We currently rely on the Wikidata Query API to identify whether or not a set of claims exists on a given property. Some of our previous bot runs has created duplicates since recent additions didn't make it to the WDQ API yet.
In our efforts to prevent the creation of duplicate entries, I am trying to better understand the WDQ-api.
The documentation of the WDQ-api states that [1] "Also, the data used here is from WikiData "dumps", so it can be a few hours old.". However, when I check on the datadumps they are either updated weekly with json dumps or incremental daily dumps as xml [2].
Also, sometimes the WDQ-api seems to have instant behaviour with claims being added, in the sense that they are immediately available through the WDQ API.

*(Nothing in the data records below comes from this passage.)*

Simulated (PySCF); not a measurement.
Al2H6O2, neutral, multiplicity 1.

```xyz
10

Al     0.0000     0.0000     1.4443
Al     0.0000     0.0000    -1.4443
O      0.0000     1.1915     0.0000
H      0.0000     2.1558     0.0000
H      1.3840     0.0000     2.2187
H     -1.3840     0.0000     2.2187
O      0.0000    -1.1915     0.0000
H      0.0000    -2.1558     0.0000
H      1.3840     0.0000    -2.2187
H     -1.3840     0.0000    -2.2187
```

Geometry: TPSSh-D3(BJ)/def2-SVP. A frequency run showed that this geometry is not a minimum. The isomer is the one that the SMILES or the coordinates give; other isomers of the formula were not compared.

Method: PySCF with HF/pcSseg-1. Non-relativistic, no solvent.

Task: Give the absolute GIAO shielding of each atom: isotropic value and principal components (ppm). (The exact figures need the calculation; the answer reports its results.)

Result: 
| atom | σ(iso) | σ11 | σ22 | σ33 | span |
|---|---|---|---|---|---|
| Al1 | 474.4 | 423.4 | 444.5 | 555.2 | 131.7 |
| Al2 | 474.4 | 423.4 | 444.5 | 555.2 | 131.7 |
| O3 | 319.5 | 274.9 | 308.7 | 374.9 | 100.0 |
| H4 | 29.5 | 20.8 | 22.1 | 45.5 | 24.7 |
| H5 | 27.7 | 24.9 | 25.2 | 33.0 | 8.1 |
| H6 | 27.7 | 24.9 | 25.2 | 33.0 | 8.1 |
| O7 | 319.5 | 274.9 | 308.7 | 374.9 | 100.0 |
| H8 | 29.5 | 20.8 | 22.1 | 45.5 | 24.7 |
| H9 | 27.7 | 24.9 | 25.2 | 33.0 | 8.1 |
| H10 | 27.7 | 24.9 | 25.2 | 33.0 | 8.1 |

How often is the WDQ api really being updated? Is it possible to query wikidata live, with WDQ and if not, are there alternatives that would allow this?
Regards,
Andra Waagmeester
[1] https://wdq.wmflabs.org/api_documentation.html [2] https://www.wikidata.org/wiki/Wikidata:Database_download
Hi there,
Are you aware of the &revision URL parameter? Last paragraph of https://www.wikidata.org/wiki/Wikidata:Data_access#Linked_Data_interface. This hopefully should help.
Cheers, Tom
Hi!
How often is the WDQ api really being updated? Is it possible to query wikidata live, with WDQ and if not, are there alternatives that would allow this?
We currently have SPARQL query service in beta[1], which is updated constantly from Wikidata. Note that since it's beta it is not stable yet both operationally and data-model-wise, so please be aware of this, also it has timeout limits that won't allow you for now to run queries that are too complex. But if you want to check it out and see if that fits your use case you are most welcome.
[1] http://wdqs-beta.wmflabs.org/
Hi Stas,
I have seen that SPARQL query service and it indeed is an interesting alternative. In terms of stability and update frequency how different is the SPARQL query service from the Wikidata Query API?
Cheers, Andra
Andra
On Thu, Jun 18, 2015 at 9:20 PM, Stas Malyshev smalyshev@wikimedia.org wrote:
Hi!
How often is the WDQ api really being updated? Is it possible to query wikidata live, with WDQ and if not, are there alternatives that would allow this?
We currently have SPARQL query service in beta[1], which is updated constantly from Wikidata. Note that since it's beta it is not stable yet both operationally and data-model-wise, so please be aware of this, also it has timeout limits that won't allow you for now to run queries that are too complex. But if you want to check it out and see if that fits your use case you are most welcome.
[1] http://wdqs-beta.wmflabs.org/
Stas Malyshev smalyshev@wikimedia.org
Wikidata mailing list Wikidata@lists.wikimedia.org https://lists.wikimedia.org/mailman/listinfo/wikidata
Hi!
I have seen that SPARQL query service and it indeed is an interesting alternative. In terms of stability and update frequency how different is the SPARQL query service from the Wikidata Query API?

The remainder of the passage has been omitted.